I love spring cleaning, any kind of cleaning, really. Whenever I have a bad writing day, or I’m not sure what’s going to happen next in a scene, out come the yellow rubber gloves, Windex, and Clorox.
The thing is, I know exactly what is going to happen if I scrub the kitchen counters and meticulously vacuum and mop the floors. They are going to sparkle and shine, like it says in those 1960s Hoover advertisements. Plus, cleaning is the perfect distraction from writing and re-writing a scene that could end up being absolute trash. And I’ve managed to rationalize it as a perfectly reasonable alternative to actually working. I’m still being “productive.” I’m outlining in my head. I’m thinking through dialogue. I need a break to digest what I’ve written. Lies. All lies. I am procrastinating.

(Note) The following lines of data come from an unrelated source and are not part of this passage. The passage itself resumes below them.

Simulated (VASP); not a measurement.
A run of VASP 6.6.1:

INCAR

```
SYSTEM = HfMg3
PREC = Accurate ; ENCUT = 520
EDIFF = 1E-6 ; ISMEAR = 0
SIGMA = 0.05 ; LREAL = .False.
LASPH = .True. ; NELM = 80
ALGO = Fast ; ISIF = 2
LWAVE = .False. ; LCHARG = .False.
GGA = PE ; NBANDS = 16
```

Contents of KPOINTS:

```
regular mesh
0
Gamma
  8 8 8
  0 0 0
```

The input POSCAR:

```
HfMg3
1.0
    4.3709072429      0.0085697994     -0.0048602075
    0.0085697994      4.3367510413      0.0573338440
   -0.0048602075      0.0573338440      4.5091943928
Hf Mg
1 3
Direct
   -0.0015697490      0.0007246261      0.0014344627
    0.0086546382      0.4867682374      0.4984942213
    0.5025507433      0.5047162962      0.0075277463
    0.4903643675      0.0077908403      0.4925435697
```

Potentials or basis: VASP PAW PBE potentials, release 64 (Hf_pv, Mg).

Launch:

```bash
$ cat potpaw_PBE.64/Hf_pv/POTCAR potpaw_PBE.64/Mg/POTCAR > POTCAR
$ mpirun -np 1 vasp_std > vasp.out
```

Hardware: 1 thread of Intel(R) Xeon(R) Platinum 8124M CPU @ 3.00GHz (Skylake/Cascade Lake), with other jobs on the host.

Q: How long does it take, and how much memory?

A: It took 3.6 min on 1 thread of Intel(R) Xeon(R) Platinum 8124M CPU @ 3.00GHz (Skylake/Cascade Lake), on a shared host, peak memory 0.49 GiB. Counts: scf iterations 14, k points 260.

And the thing about cleaning is that everything just ends up getting dirty again. If you like to dust and organize as much as I do, you can find dirt to wipe up anywhere — at any time, like on a Saturday afternoon when I should be writing, finishing my thesis, and catching up on Publisher’s Marketplace. Or at 3:00 a.m., when I should be sleeping. In fact, cleaning has become the very bad habit I have to give up, because my shirts don’t need to be folded or color-coordinated again. But as I edit the final scenes of my manuscript and get started on the next one, I can’t seem to stop myself from rearranging everything around me.
The problem is I’m cleaning the wrong thing, and I know it, even as I take the Scrubbing Bubbles out from under the kitchen sink.
What I need to do is de-clutter my life. I have to clear out space in my mind and make more room to think about my books. So this morning, I woke up early and worked out, for the first time in longer than I’m willing to admit, even to myself. I had time alone, away from my Swifer Wet Jet, to think and brainstorm and not worry about anything except my characters. I got to go somewhere else, a land I invented where there is no such thing as dust.